As a new user of Stan, I am trying to understand how the order of statements in the model block affects the model being fitted.
(1) Do you know of a place (site) where I can see examples of correct / incorrect statement orderings, as well as a discussion of why the incorrect order is wrong? I’d like to understand how the statements in the model block translate to C++ code (e.g.) in order to carry out the MCMC, so I’m not simply guessing at a correct ordering of statements.
(2) E.g., in the example in the Stan reference manual for “fitting a Gaussian process”, my guess was that the priors for eta_sq, rho_sq, and sigma_sq would come before the definition of Sigma, but the example shows the defn of Sigma coming first. Why is this? Or does the order even matter in this example?
Statements are executed sequentially (as in R, Python, and almost any language except BUGS).
Using a variable before it is defined is a common mistake that will usually result in NaN (not a number) being propagated through all the calculations.
The model block builds up an expression for the kernel of the log posterior. Since addition is commutative, it does not matter what order you add the log-density terms in.
1 Like
+1 to all of what @bgoodri said. Just adding a little more clarification.
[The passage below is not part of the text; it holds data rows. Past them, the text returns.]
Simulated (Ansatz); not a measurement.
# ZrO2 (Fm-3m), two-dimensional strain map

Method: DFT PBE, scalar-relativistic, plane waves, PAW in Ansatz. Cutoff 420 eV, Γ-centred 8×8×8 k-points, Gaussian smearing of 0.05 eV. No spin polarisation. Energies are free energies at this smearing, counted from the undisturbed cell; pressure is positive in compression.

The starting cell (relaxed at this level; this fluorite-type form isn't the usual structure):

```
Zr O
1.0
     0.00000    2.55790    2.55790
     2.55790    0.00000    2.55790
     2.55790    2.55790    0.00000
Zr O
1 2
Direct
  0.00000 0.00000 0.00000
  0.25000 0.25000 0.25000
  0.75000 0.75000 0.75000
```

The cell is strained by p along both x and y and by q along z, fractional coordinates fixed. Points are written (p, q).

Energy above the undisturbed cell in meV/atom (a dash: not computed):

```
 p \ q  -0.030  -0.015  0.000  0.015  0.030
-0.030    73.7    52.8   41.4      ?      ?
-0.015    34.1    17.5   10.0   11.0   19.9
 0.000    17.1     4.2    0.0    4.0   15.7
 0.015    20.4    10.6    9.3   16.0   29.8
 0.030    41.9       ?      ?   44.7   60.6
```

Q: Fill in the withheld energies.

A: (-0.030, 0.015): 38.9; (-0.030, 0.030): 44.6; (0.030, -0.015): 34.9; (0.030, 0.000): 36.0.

Stan is an imperative programming language. BUGS and JAGS are declarative.
In theory, this is true. In practice, this is usually true. The only time this doesn’t hold is when the floating point arithmetic for the particular model isn’t commutative (see stackoverflow discussion for more details).
On a given platform, the compiled Stan program will run identically with the same seed. If you change the Stan program’s order of adding the log density terms, it should run identically, but if there’s any difference in floating point (down to even 1e-12
absolute), then the draws will be different given the same seed.
1 Like
Re 2,
eta_sq ~ cauchy(0, 5);
Translates to:
target += cauchy_lpdf(eta_sq | 0, 5)
Basically ~
is not an assignment (eta_sq is not being assigned a value by the sampling statement, which is why it’s okay this happens after Sigma is built). Check section 4.3 for details on the ~
vs target +=
syntax (target is a special value that holds the accumulated log probability of the model).
The reason the code works like this is eta_sq/rho_sq/sigma_sq already had values before that block started executing. The values of the parameters define the state of the MCMC trajectory – the model block is just used to evaluate the log probability [and gradient of the log probability] at any particular state.
That make sense?
Chapter 5 (Program blocks) has more details on how all the blocks fit together.
Non-commutativity of floating point is unlikely to be a problem in any of our models. It can lead to different behavior as Daniel says (even switching OS or compiler can lead to different behavior because floating point is a moving target within some precision constraints).
The key thing to understand is that the data is all defined when you hit the transformed data block, then it’s just a regular program. Similarly, parameters are all defined when you hit the transformed parameter block (and everything from previous blocks is defined once you get to the model block). Then because the ~
statements just add to the log density, it doesn’t matter what order they come in. But otherwise, if you’re defining local variables, order matters.